Canadian earthworms. Public enemy number one?
A new study details how the common earthworm is disrupting the ecology of Canadian forests and presently wreaking havoc on maple tree stands in Quebec’s Eastern Townships.
For some time now scientists have been investigating the role played by the lowly earthworm in changing the soil composition of Canadian forests. Almost all earthworm species in Canada are non-native, having come across the Atlantic with European settlers. And although the average gardener loves to see them digging in the dirt and helping to decompose plant matter and aerate the soil, earthworms have become a real threat to some plant species in our forests.
The study’s researchers found that the presence of earthworms in the sugar maple forests of southern Quebec corresponded with a thinning out of the forest floor, with fewer new shoots of red and striped maple, American beech and also two fern species.
“The most likely explanation is that the earthworms consume organic matter in forest litter,” says the study’s lead author Line Lapointe, professor at the Université Laval’s Faculty of Science and Engineering. “This results in soils that can’t hold as much moisture and that in turn interferes with seed germination and the ability of some species’ plantlets to survive.”
How earthworms spread
The dew worm or Canadian night crawler (Lumbricus terrestris) is the species currently causing damage to Canadian forests. (The name is deceiving – it too came from Europe.)
Stephen Westcott-Gratton of Canadian Gardening explains that, unlike in the backyard garden where fast turnover of soil is a plus, forests need to work on slower timelines, hence the trouble with the earthworm. “Once present, the earthworms gorge on the forest floor’s rich leaf litter, leaving the underlying mineral subsoil exposed and effectively wiping out tree seedlings, flowering plants and ferns who suddenly find themselves without a root zone.”
The issue is not one of earthworms charging across the country on their own – they only travel about 5 to 10 metres per year or one kilometer every 100 years – but of human-caused distribution. In Alberta, scientists only began noticing earthworms starting in the mid-1980s. Now, attempts are now underway to limit their spread. The Alberta Worm Invasion Project (yes, such a thing exists) studies the earthworm’s effects on local forests and advocates for more vigilance to prevent their spread.
Researchers with the Project list a number of ways that citizens can help. At the top of the list, anglers need to make sure that they don’t dump unused earthworms after fishing, and off-road enthusiasts should clean the tires of their ATVs to remove earthworms and cocoons. As well, it’s important to avoid transporting leaves, mulch and soil between sites unless you are sure they don’t contain earthworms or cocoons.

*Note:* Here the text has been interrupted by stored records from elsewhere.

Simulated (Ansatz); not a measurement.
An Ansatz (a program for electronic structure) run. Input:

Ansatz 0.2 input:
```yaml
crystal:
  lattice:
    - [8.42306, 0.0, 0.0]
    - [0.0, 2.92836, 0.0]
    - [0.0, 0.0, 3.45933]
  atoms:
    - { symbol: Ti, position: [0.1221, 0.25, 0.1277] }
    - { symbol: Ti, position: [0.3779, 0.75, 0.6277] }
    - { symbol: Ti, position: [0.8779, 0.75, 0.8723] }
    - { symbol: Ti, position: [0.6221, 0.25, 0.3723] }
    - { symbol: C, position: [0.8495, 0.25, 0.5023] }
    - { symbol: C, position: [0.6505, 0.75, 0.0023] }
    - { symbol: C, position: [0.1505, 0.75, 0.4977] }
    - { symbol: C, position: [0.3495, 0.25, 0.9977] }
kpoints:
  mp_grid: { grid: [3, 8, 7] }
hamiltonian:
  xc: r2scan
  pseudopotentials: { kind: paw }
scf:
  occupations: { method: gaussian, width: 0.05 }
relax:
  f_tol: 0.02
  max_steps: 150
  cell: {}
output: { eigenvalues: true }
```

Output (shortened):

But help may be on its way from an international source. Recently, the European Research Council awarded a 1.5 million Euro ($2.27 million dollars Cdn) grant to the German Centre for Integrative Biodiversity Research in Leipzig, to study the effects of European earthworms in North America. According to the Centre, the ECOWORM project grant “will fund the first systematic study on the impact of earthworms on plant communities and soil food webs.”
Aren’t earthworms good for the soil?
But wait, you say. I thought earthworms were good for the soil and for the environment? That can be attributed to none other than Charles Darwin, who studied earthworms for decades and even wrote a book about them called The Formation of Vegetable Mould through the Action of Worms with Observations on their Habits, in which he offered nothing less than this rave about the slimy brown creatures. “It may be doubted whether there are many other animals which have played so important a part in the history of the world, as have these lowly organized creatures”.
That page turner did unveil some previously unknow facts about earthworms, including that they can move as much as ten tons of soil each year and have some rudimentary problem solving ability.
The issue is that there is a bit of a misunderstanding about health soil.
“The earthworms are in the soil because the soil is healthy. They are not necessarily doing anything for it,” says Peter Groffman, a soil ecologist at the City University of New York.
Groffman, in a recent talk with NPR’s Ira Flatow, expanded on this explanation.
“The soil’s probably pretty well aerated anyway. Certainly if we have soils that are compacted, say, that have seen a lot of traffic, people walking on them or driving on them. Compacted soils, earthworms can have very beneficial effect by aerating the soil. Most of our research is focused on forests and the effects that earthworms have in forests are – forests are naturally very well aerated. And so the benefit of the aeration in forests is probably very limited.”
Part of the problem is that the small tunnels worms create allow nutrients and pesticides to leak into nearby waterways.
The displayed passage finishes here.